Crash at end of backup because filelist is more than 4GB, efficient way to recover?

ts678 · March 28, 2024, 12:55pm

You’re probably thinking just about scaling up. There’s also scaling down, e.g. to backup a NAS. Embedded databases can sometimes be persuaded to scale up, but the awkwardness of a non embedded database may make it hard to go small and maintain it. It’s likely a separate process using more files for its databases than SQLite, and possibly having to run in a Docker container.

For maintenance, SQLite is (somewhat) a single file database. You don’t want to get to where a special backup procedure and tool is needed to backup the database for your backup program. Recently, we’ve been dodging that with database recreate from destination, but that grows slow when the backup grows large, because of too many files and too many blocks to insert back in.

Fancier database comes up sometimes, and you can see the other opinions. The most recent:

The “many roundtrips” probably refers to the opposite side of database use. I talked about the problem of a few large queries getting slow, but there are also millions of tiny ones that add up.

To see what I mean (and make a really big profiling log), you can also add the option below to enjoy what I think by default are mostly per-block SQL requests on small blocks. They add up, however they don’t stand out in the profiling log the way the occasional really slow queries do.

Some profiling tools can add up the total time cost of repeated fast queries. Duplicati doesn’t, however there’s a limited amount that can be done short of a redesign to not be issuing them.

Generally in SQL, I think things like inserting rows to the database one at a time is expensive.

  --profile-all-database-queries (Boolean): Activates logging of all database
    queries
    To improve performance of the backups, frequent database queries are not
    logged by default. Enable this option to log all database queries, and
    remember to set either --console-log-level=Profiling or
    --log-file-log-level=Profiling to report the additional log data
    * default value: false

In a sense, this is also a scaling up and down problem. Does any one solution cover all cases?

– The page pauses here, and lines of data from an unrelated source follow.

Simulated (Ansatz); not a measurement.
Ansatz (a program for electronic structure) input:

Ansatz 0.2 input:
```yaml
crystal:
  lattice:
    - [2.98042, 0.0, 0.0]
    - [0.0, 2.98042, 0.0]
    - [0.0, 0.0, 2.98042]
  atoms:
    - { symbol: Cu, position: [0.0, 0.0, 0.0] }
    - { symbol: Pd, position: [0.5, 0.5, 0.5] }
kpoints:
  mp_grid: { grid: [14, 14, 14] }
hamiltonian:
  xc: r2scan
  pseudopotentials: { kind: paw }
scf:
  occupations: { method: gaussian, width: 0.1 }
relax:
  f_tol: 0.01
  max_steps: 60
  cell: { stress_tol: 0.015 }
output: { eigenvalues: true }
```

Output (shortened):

Introducing “Duplicati, Inc.” is an unknown, but it might force a greater emphasis on large scale.

If you look at other comments on SQLite, you’ll see some saying it’s single-threaded, which is a function of it being a library that uses the thread of its caller. I think a caller that wants threading could implement it in the application. It might not be simple, and it requires thought on its usage.

Threading here is aimed at the annoying Task Manager (etc.) view of only getting one CPU core worth of SQL CPU processing on your far higher core system. There’s also the problem that the hard drive might collapse first. I’m not sure quite how big databases manage to avoid that issue.

Personally, I have a feeling that SQLite nested loop joins are where Duplicati’s big joins get slow.

I am not an SQLite wizard, but here are some docs:

Using SQLite In Multi-Threaded Applications

Order of Tables in a Join

The current implementation of SQLite uses only loop joins. That is to say, joins are implemented as nested loops.

Table and Index Scans

For each table read by the query, the output of EXPLAIN QUERY PLAN includes a record for which the value in the “detail” column begins with either “SCAN” or “SEARCH”. “SCAN” is used for a full-table scan, including cases where SQLite iterates through all records in a table in an order defined by an index. “SEARCH” indicates that only a subset of the table rows are visited.

Ways to gain speed including adding indexes to encourage the query planner to choose search over scan. I think I had a query the other day that chose to scan on innermost loop. It was slow.

You’d have to clarify that. The database doesn’t store any of that but it does track it, for example metadata such as a timestamp is stored in some dblock file alongside blocks of some files’ data. Blocks don’t have metadata, but they may be metadata. They might also be a blocklist. It’s all in rather flat layout in storage. In the database, SQLite already uses B-Tree tables for performance. How to work a query is left to the database, which doesn’t say hierarchy can’t be used, but how?

There are quite a few other performance paths, such as usn-policy on Windows to avoid drive scanning on Windows. If you’re in a millions of files situation, scan can be slow, however USN journal itself has a fixed size, and may need enlarging using Windows tools such as fsutil usn.

Options exist to increase upload parallelism, CPU concurrency, and other things. It’s tuning for specific situations and desires. If you want to play with SQLite cache tunings, search forum for CUSTOMSQLITEOPTIONS_DUPLICATI using the forum search too. Feel free to look into the settings on all of this which work well for your case. Favor results over any general opinons, as situations vary a lot, and both equipment and personnel to investigate are rare. Try some ideas.

Wow. I made a 10 million file tree of empty files (1 TB drive on this desktop won’t hold big ones), tried to back it up with Duplicati, found it taking too long, and added an exclude. Formerly I used Macrium Reflect Free for a fast backup to a USB drive. That’s gone, and file backups are slower.

I’m not sure why. Probably the image backup just dumps the Windows master file table as data, rather than having to walk it and inspect individual files to look for clues suggesting need to read.